Leap Motion: Size & build
The device itself is barely bigger than a packet of gum. Measuring 76mm long, 30mm wide and a mere 13mm high, the inoffensive brushed aluminium and black-glass shell will blend in next to anything iMac-like.
Leap Motion: Setup
Setting up the Leap Motion is as easy as plugging in the USB and downloading some software. Given the seven- month delay in bringing the Leap Motion to market we were pretty eager to get started. Three run-throughs of the tutorial and we'd finally graduated from aimless finger jabbing to drawing tentative shapes and beginning to visualise the virtual window now within our grasp.
The Leap Motion's three infrared eyes and dual cameras give you virtual control of a modest space hovering somewhere over and in front of your keyboard. It tracks your wrists, hands and all ten fingers with a claimed precision of 0.001mm. Our rulers don't go down that far but, while you're still learning to use the Leap Motion, 'precision' won't be the first word springing to mind.
For a start, there's no universal set of gestures. Some apps use a finger jab for a click, others come up with their own methods. It takes away from what should be an unthinking, intuitive experience. And while the Leap Motion generally does a good job of keeping track of all ten of our digits, it can have an annoying tendency to lose them if you hold your hand at the wrong angle.
Leap Motion: Content
Both OS X and Windows are catered for but the Leap Motion won't let you control either out of the box. Instead you'll be confined to apps from the Airspace Store. It boasts 75 launch titles but while spinning round a 3D molecule model or taking apart an intricately detailed human skull with your bare hands can be fun, we sense there's more to come from developers than this.

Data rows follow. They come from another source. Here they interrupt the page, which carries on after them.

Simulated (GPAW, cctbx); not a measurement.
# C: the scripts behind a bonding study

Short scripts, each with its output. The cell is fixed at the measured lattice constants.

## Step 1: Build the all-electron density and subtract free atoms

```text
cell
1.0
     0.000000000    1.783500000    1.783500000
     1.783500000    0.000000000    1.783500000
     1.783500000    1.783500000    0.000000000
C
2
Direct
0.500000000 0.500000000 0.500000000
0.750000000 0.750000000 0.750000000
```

Google Earth is one of the small number of mainstream apps to make it on there. Promo videos show nimble fingered Californians zipping around the globe with intuitive hand-waving ease. We found it maddeningly sensitive – sending you spinning into space with the merest gesture – but satisfying to use once mastered.
Leap Motion: Games
On the gaming front, Cut The Rope is surprisingly addictive in air-slashing form but can't quite live up to the accuracy of actually touching ropes on an iPad or phone screen. Virtual flight apps nail the interface better but most games fall into the psychedelic experimental category - to varying effect.
Leap Motion: Verdict
In creating the Leap Motion the designers began with the idea of making modelling virtual 3D clay as easy as modelling clay in the real world. We think that's where Leap Motion's future lies – in innovative 3D applications not yet dreamt of. Till then it hovers somewhere between gimmicky toy and impressive proof of concept – but at a price that screams 'buy me anyway'.